OpenBTS (www.openbts.org) is an open source software project dedicated to revolutionizing mobile networks by substituting legacy telco protocols and traditionally complex, proprietary hardware systems with Internet Protocol and a flexible software architecture. This architecture is open to innovation by anybody, allowing the development of new applications and services and dramatically simplifying the setting up and operation of a mobile network.The OpenBTS software is a Linux application that uses a software-defined radio to present a standard 3GPP air interface to user devices, while simultaneously presenting those devices as SIP endpoints to the Internet. - It’s all software, it’s all IP, and it’s open for innovation. - A handset or modem appears as a SIP device, without the need for any special software on the device. - For small networks, the network hardware can be reduced to a single commodity server with a software-defined radio. - Any IP connection can serve as backhaul, including point-to-point WiFi. - All of the software runs on Linux and connects with commonly used IP protocols, so the core network can be virtualized as a cloud service. - Proprietary software found in a conventional cellular network can be replaced with open-source applications. - Because the new network is based on IETF internet-age protocols, developers do not require additional training to deal with archaic legacy technologies.

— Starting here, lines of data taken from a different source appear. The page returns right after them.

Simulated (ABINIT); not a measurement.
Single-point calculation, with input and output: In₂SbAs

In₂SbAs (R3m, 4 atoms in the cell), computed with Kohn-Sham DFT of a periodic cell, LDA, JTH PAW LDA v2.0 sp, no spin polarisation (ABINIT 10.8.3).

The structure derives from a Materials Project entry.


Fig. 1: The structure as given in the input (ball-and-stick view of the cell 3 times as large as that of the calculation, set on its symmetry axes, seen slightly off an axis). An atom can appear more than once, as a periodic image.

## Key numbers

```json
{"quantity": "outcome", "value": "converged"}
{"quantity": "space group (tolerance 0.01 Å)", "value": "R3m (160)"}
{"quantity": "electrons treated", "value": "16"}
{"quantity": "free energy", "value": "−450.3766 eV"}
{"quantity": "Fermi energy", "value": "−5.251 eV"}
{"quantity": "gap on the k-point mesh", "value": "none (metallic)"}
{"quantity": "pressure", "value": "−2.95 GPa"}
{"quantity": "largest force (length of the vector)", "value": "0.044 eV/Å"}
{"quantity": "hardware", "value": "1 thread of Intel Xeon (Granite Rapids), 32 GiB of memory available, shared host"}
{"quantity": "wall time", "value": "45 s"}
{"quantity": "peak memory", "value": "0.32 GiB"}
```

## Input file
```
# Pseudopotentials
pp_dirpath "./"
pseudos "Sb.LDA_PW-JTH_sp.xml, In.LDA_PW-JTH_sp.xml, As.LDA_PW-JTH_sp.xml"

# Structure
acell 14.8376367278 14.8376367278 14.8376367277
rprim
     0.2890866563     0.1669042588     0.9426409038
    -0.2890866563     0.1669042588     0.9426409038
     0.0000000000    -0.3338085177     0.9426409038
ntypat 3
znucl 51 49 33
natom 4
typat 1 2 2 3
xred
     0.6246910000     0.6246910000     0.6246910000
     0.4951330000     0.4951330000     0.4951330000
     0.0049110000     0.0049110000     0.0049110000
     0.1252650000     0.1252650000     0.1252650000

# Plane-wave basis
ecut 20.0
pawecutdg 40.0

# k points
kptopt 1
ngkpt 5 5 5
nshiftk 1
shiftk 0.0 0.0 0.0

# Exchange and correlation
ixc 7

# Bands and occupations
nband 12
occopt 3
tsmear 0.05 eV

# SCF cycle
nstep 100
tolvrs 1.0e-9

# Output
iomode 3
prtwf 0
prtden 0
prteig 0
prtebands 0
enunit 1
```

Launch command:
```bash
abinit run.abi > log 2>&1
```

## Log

Development of a new positioning system using existing terrestrial TV signals. Responsible for many critical aspects of system, including: • Design and implementation of multipath mitigation, positioning, and optimal channel selection algorithms. • Embedded software implementation of core signal processing algorithms using ECOS/OpenRISC architecture. Real-time implementation based upon multithreading, interrupts, state machines, etc. • Development of a localized positioning system based upon localized TV transmitters surrounding a building or small area. • Development of messaging protocols for communication b/w user device and positioning server. • Development of hybrid positioning solutions; i.e. combining other signals like GPS, DVB with TV signals.

Development of new signal processing algorithms for improvement of communication system performance, particularly efficient handling of packet retransmissions. Current results include: • A low-complexity diversity algorithm which involves an optimized adaptation of bit-to-symbol mappings per packet retransmission, greatly reducing frame error rates and increasing throughputs in a wide variety of scenarios. • Development of ARQ protocols for MIMO systems, integrating multiple retransmissions via an augmented sphere decoding/detection algorithm. • Optimal linear precoders that enhance the overall channel capacity provided by packet retransmissions in frequency-selective channels. • A low-complexity receiver which reduces frame error rates and increases throughputs by exploiting the inherent diversity of retransmissions through time- varying frequency-selective channels. • A low-complexity channel equalizer based upon iterative decision feedback.

Responsible for algorithm and software design of signal intelligence (COMINT/SIGINT) systems for various government customers. Project involvement includes: • A real-time GSM Environment Analyzer, a product that detects and fully characterizes GSM signals in severe co-channel environments, successfully tested and demonstrated at overseas facilities. • Algorithm development of similar analyzers for EDGE and IS-136 environments. • Development of commercial drive test set software for GSM, IS-136, and EDGE. • Limited development of software for an automatic signal detection and 
classification system involving the use of higher-order cyclostationary statistics. • A novel geolocation algorithm that uses maximum likelihood estimation 
techniques.

Worked in development group of SATCOM product, a digital radio that provides voice and data services for commercial airplanes via the INMARSAT satellite system. Responsible for defining physical layer system requirements and tests for SATCOM products. Project leader for designing a new test apparatus for physical layer testing using advanced signal processing techniques and technologies.

Worked on the RDRN (Rapidly Deployable Radio Network) research project funded by DARPA, contributing to the hardware and signal processing design of a 1.2 GHz, 2 Mbps beamforming digital radio. Also worked on design of a programmable 10 Mbps digital beamforming receiver. Design and implementation of several novel FSK modulation and demodulation schemes, using a TI TMS320C50 DSP. Designed and implemented an “orderwire” radio system, which used 430 MHz amateur packet radios and GPS (Global Positioning System) receivers. Helped created a software radio testbed for DSP demodulation of radio signals.